Cooling pads! - Do they make a difference? tell me what you think!

Are you a legion laptop user? if so. Are you using a cooling pad or no,and do they think they make a difference?. I personally think they really do,performance wise and ergonomically. and they dont cost alot neither. but from your view are they worth it?

  • meant so say ''do you think they make a difference'',sorry for the error guys xd

  • I don't have legion but I've used cooling pad for my 1060 laptop and it helps lower the temps with about 5 degrees Celsius. Applying liquid metal helps a lot too. maybe with another 5 degrees Celsius

  • When I buy my legion 7 it was impossible to get the legion laptop stand. Sold out on Amazon and Lenovo site for ages. I then buy the standard Lenovo metal laptop stand. I feel it helps, the tilt of the stand helps the airflow. 

  • Yes it does help with airflow and cooling, especially as the Targus Chill Mat version I have is solid underneath and covered in fabric so I can use it on my lap, the sofa or lying on a bed with no airflow restrictions. Ergonomically not so much the way I use it since not at a desk anyway. I obviously don't carry the chill mat with me when I'm working on the road with the laptop either as it's too cumbersome.

  • This topic is kind of my forte.

    I have tested several on several machines.
    Raising the back helps the laptop fans breath easier. Less restriction means more airflow.
    Lesser 5v fans pretty much replicate this by creating a breeze so again the fans don't have to suck the air in as much.
    I made a cooler with 2 Arctic P14's running at 15v, they made a nice difference to my A15, but I had opened up more vents on the chassis to aid airflow.
    Lastly I bought a GT500, which is a monster, noisy but moves a lot of air and has a memory foam seat so air cannot escape unless it is through the laptop.

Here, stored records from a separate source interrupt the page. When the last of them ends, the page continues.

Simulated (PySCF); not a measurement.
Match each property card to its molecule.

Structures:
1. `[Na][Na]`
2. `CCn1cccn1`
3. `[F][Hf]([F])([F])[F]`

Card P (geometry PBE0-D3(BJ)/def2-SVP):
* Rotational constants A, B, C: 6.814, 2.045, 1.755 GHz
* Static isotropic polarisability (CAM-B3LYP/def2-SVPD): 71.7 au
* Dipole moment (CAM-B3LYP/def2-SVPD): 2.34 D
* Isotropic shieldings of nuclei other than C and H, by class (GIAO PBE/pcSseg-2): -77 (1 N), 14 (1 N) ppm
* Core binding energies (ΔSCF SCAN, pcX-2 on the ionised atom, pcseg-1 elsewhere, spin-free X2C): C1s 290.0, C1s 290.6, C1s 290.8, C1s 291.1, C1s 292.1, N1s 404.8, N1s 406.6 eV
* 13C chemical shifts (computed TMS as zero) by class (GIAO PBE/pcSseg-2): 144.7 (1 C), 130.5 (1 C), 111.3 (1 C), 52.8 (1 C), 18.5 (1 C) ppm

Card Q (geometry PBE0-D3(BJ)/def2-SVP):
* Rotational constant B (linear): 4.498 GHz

    There is a science to this:
    Fan type, static pressure and ventilation.

    Fan types are limited to axial traditional and centrifugal blowers.
    Axial are quieter generally but due to design and material issues the blades do not cover the whole housing, meaning any air you blast at something, if it can't go through it, it will come back around the blades. This also limits static pressure quite a lot. Centrifugal blowers tend to pull in from the bottom and blow out from the side (speaking more specifically the GT500 design), because blades and fan chassis is irrelevant here, you get no blow back to speak of. This allows much greater static pressure, the downside is they are larger and noisier fans.
    My homemade cooler made a good difference over stock albeit with more ventilation on the A15, I gave that to a friend and it netted him about 10-15c on his Legion 5 5800H 3060 machine so I know it works well on unmodified machines too.
    The ventilation plays a large part of the cooling effect, if you have restrictive inflow, although and positive pressure against the fans will garner results, the more air and easier path it has to those fans the more air can be shifted. If there is generally more throughput in the chassis itself ALL components are cooler. So spikes are a little lower and the heat soak takes longer, the over all temperature will be lower too.

    More airflow within reason is better. I have tested 2 gens of Legion 5 on my GT500 and both saw heavy drops in temps. Made even better by swapping PTM to liquid metal, but that's not the point. dissipate the heat faster and temps stay lower. In personal experience, coolers like the GT500, can make a stark difference in temps.

  • The gt500 is so huge. i currently have a basic cooling pad that cools my laptop by like 4-6c or more depending on load. i mostly use it with fans off but turn them on if it gets too hot and then it starts to make a difference. i can feel the cpu getting cooler and the gpu has no trouble with temps. altough. 15c thats A LOT i must say.

  • I bought a decently-priced Klim cooling pad from Amazon and although it doesn't make a world of difference, it is noticeable. Even just now, I was running a game and noticed a few skips and jumps, then realized my pad wasn't plugged in, so plugged it in and the skips disappeared almost immediately.

    I will say, however, that I've had equal if not better performance enhancements from using a tall, minimalist metal laptop stand. My Legion laptop is old and discontinued now, but it seems to work best with anything that elevates it off of a solid surface (which presumably blocks heat escape).

    So yeah, all in all, cooling pads do help, but I'm not sure they help significantly more than simply elevating your Legion laptop would, unless they are very advanced/high end.

  • From my experience, yes, they do make a difference, but that difference might not be justifiable by the cost of the cooling pad. In many cases, getting a simple laptop stand that elevates it and provides the laptop with some breathing room, allowing air to flow freely, can already make a noticeable difference for a fraction of the price.

  • I haven't done any proper tests so I can only say what I've observed. Please take it with a grain of salt haha
    It does seem they do make a difference. Ever since I've started using them I've noticed that my laptop doesn't warm nearly as much and the fans don't turn on. And it seems to run faster

  • I have the same pad and I agree that the difference it's quite noticeable.